If you’re currently employed and need the monthly income don’t drop what you have to train to become a life coach. The pressure you’ll put yourself under will play havoc with your ability to enjoy the training and thoroughly integrate and practice what you are learning.

Stay away from ‘quick fixes’

No matter how experienced you are or how adept your people skills, ensure you invest in thorough and credible training.

Quality training will impart a high degree of self awareness, knowledge, skills and a certain amount of experience. This all takes time and is not something you should realistically expect to achieve in a few days or weeks, even if you do it full time. Set your sights on working methodically for a few hours per week over the course of a year (or even longer if you have less time to spare).

Choose broad based training

Start out with holistic, broad based training. You can always build on this solid base with more specialised training in due course as you find your way as a coach.

If you start out with more specialised or ‘niche’ training you are likely to find this quite restrictive.

Ensure you have ready reference material

The problem with some online courses and even classroom based training is that you are usually heavily dependent on the quality of the notes you take in class, the handouts you receive or your ability to download and print material from the Internet.

Having comprehensive, professionally prepared training and coaching material on hand to fall back on will be of enormous boost to your confidence when you start coaching for reward and need to refer back to your notes.

Set a clear vision and powerful intent

Having a clear vision of what you want to achieve and matching this with strong intent to achieve your vision will put you way ahead of many other would be life coaches.

Take your vision beyond just completing training. Envision yourself as a successful, happy, life coach with a flourishing practice, either part of full time as it suits you.

Set your intent to achieve this vision and maintain that intent no matter the detractors you will encounter.

Don’t make it up as you go along

Your coaching will be defined by your unique character and style and the types of people you choose to coach. But you will, ideally, need a coaching system or structure to follow, at least in the early stages of your practice.

Clients will will intuitively know when you are ’freeform’ coaching without being very good at it. They will feel far more at ease if you take them through a structured programme or personal transformation.

Don’t fail to plan or you might plan to fail

Life coaching is just like any other business. You need to have and to follow a viable plan for your practice to have the best chance of succeeding.

Who will you coach? What hours will you coach? Where and how will you advertise? Will you work from home or from other premises? Will you coach after hours? Will you coach face to face or by telephone/Skype or both? How long will your sessions be? How much will you charge? Will you charge by session or by the month or by programme? What will your overheads be? How many clients will you need to cover your overheads?

The answers to all of these questions and more need to be clear in your mind before you start out.
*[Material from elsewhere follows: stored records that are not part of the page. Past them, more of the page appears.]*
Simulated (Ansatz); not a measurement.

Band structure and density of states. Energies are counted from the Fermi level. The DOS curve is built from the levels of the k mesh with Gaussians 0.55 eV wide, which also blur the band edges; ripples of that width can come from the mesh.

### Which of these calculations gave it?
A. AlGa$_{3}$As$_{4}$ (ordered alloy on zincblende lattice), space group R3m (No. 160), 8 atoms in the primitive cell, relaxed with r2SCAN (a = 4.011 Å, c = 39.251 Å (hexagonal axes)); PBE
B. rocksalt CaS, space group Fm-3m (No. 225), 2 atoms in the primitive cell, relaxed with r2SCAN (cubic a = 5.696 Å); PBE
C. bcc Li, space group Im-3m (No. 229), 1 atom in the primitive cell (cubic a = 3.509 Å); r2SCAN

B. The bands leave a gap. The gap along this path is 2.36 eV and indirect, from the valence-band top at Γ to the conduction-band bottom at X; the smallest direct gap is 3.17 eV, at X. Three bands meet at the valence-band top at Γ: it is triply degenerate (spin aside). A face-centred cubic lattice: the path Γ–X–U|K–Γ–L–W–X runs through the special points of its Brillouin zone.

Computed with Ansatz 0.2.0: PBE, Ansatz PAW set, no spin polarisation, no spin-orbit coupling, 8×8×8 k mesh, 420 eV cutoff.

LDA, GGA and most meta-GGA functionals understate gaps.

Learn to live with ‘’marketing’ and ‘selling’

In my experience most life coaches wince when they hear the words ‘selling’ or ‘marketing’. They’re just not ‘salesy’ types. And yet, to survive and prosper life coaches, just like all other business people, must know how to market their practices and sell their services.

The answer is not to avoid the whole sales and marketing thing but rather to confront it head on. Learn about the art and psychology of selling and marketing, understand what it involves and apply it in your own unique ‘life coachy’ way.

Learn from those who have gone before

Why reinvent the wheel? There have been many, many very successful life coaches. If you can learn from them and adapt what they have done to suit your own needs then you too will be destined to enjoy success.

New Insights

When Neil Asher – the ‘founding father’ of New Insights life coach training – created the original home study certification programme he did something no other life coach training institute had given a great deal of thought to.

He reasoned that the true measure of New Insights’ success would be the success of the coaches trained by it. Their success would be determined not simply by the degree of knowledge and skills that they possessed upon certification but their ability to apply what they had learnt to create and sustain a prosperous business.

New Insights life coach training remains unique today in that it combines thorough, extensive training, with a structured coaching system and a host of practical advice, tips and information on how to plan, promote and market a life coaching practice and how to sell coaching services effectively.

As I am often at pains to point out in our marketing this is much more than training. This is a wonderful, full blown value for money home business opportunity that can be pursued either full or part time.

 

9 thoughts on “Prosper as a Life Coach”

  1. Hi there,

    I have just seen this on the blog and would love to read more, which I will when I’m not in the office, but I have a challenging question for you all out there – ‘I’m training to be a life coach and I love psychology and life coaching but between now and me requiring the right qualification to become a life coach, what work can I do that will prepare me for this vocation without me having to be in the corporate world. I’m very unhappy here but don’t seem to find a place that I can go and practice my skills without having a degree.

    1. My best advice is to read every article you can on this Blog. It should keep you busy but it will definitely prepare you 🙂

  2. Roger Arendse

    Wonderful and helpful insights on this theme, Bill. Thanks! Contrary to your very sensible counsel that we start our new (coaching) venture ‘part-time’ while still earning and building from there, I took the plunge and left a secure paying job to go full time into my coaching practice. There were many reasons for this decision which I won’t go into here. And ‘Yes’. the challenges have been great and many are ever present. Though personally, I feel the fulfillment and freedom to live through this ‘adventure’ outside the bounds of ‘fixed-salary employment’ that at 9-5 job provides. And I continue to learn and stretch myself as a human being and as a coach, especially in opening up to more opportunities to contribute and make a difference in the lives of others and in my world. All the best, Roger

    1. Bill Burridge

      It sounds like you are relishing the challenge. Thanks for sharing some real life experience Roger!

  3. Hi Bill

    Since my life coach training with New Insights several years ago I specialised working with both women and ex offenders. This has been on a contract ( on an hourly rate) basis in a variety of locations. This gave me lots of experience in challenging settings which has paved the way for me. I now feel ready to make a change and take on a more private client base as a self employed life coach. I intend to change my lifestyle so its time the coaching work I do is valued .Any advice is gratefully received Bill

    1. I would commend to you the Business Support manuals originally included with your training material. You’ll find a gold mine of ideas and advice in there. Kind Regards – Bill.

  4. An outstanding blog, Bill which begins with the crucial point that one needs a vision, then perseverance, followed by a business plan and the 2 indispensable tools called sales and marketing. I am so grateful that my previous careers of teaching, financial planning and owning my own Aerobics and Callanetics studios, have provided me with a firm foundation for becoming a self employed New Insights Life Coach, working full time from home. What I need to do every day, is to work hard, to ask for referrals and to build relationships by networking, and then to exercise patience. I believe that if my intention remains noble, all my needs will be met.